Distributed training is even slower sometimes

Used DistributedDataParallel, but find that the speed with 4 nodes (4 GPUs per node) is sometimes even slower. Sometimes, the job runs 4300 images for each second, which is normal. If it is 4300 at the beginning, the job will always be running at this fast speed. But sometimes, the job is running at 1000 images per second, and the whole job will be at this speed always. The jobs are running in a cluster, and in different physical machines but same machine type.

For the job with problematic issues, the GPU utility is always 98%~100%. Pytorch version = 1.4; CUDA=10.1; Ubuntu 16.04 docker image. NCCL is for sure to use the Infinity band with the following logs. The time cost of data loading is also very small (less than 1%).

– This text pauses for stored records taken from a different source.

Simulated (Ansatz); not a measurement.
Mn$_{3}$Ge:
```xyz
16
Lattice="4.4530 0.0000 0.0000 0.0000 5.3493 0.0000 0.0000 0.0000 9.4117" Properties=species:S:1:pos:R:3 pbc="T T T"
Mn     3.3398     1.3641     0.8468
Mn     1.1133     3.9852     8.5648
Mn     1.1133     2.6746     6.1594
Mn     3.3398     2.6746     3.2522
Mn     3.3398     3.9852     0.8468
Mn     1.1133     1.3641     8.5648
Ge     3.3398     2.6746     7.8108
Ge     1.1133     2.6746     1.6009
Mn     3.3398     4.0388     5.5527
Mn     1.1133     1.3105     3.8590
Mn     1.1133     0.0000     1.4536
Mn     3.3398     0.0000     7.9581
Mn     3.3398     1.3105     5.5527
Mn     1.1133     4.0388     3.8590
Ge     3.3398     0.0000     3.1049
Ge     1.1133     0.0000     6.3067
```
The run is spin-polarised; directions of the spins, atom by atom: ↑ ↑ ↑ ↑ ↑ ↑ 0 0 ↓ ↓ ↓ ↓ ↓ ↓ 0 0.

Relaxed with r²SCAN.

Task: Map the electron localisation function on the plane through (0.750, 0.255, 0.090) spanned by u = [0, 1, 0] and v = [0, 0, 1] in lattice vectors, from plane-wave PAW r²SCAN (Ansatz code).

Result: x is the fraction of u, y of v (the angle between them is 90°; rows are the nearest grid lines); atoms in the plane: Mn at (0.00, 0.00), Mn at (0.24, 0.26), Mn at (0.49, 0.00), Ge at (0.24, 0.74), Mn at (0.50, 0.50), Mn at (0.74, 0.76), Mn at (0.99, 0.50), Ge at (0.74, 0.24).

Are there any idea to debug?

41de615398b349e78486287e94d4883b000000:1573:1573 [0] NCCL INFO NET/IB : Using [0]mlx4_0:1/IB ; OOB eth0:10.0.0.4<0>

Do the jobs always run on the exactly same set of machines?

If not, can there be any straggler in cluster? Or can different network layouts (same rack, different rack, etc.) play a role here?

For debugging, it will be helpful to identify which step (forward, backward, opt.step) takes longer (on all nodes) when the throughput drops to 1000 images/s. elapsed_time should be able to tell that. All communication in DDP occurs in the backward pass. If all steps are the same but the backward pass takes long for all processes, then it might be caused by network issues. If some processes suffers from slower data loading, or slower forward, or slower optimizer, it looks more like a straggler problem.

Thanks for your reply. I checked again. They are not running on the same machines. For the problematic job, i killed it and re-run it. The job was scheduled on those 4 machines again and the speed is still 1000. Then, i submit the same job again, which are scheduled on another 4 machines. The new job is running 4k. So, the problem might be the issue of machines or rack as you suggested.

One more question is that if the network has some issues on those machines or straggler issues, would it be possible that the GPU is still utilizing 98%~100%? The GPUs are fully utilized and i was thinking there is no network issue.

Not 100% sure, but if GPU reports block waiting for AllReduce as busy, then slow network or straggler could lead to 100% utilization for the entire group. This can be measured by submitting a job that only runs allreduce. BTW, based one past observations, GPU would (sometimes?) report 100% utilization even if DDP hangs. So I think this is possible.

cc @ngimel in case you know how CUDA would behave here :slight_smile:

@mrshenli is correct, if there are straggler GPUs, other GPUs waiting for them would report 100% utilization with AllReduce.

1 Like

Thanks very much @mrshenli @ngimel for the explanation of ALLReduce leading 100%. One more question is, is there any way to detect which GPU is the straggler (among 16 GPUs)?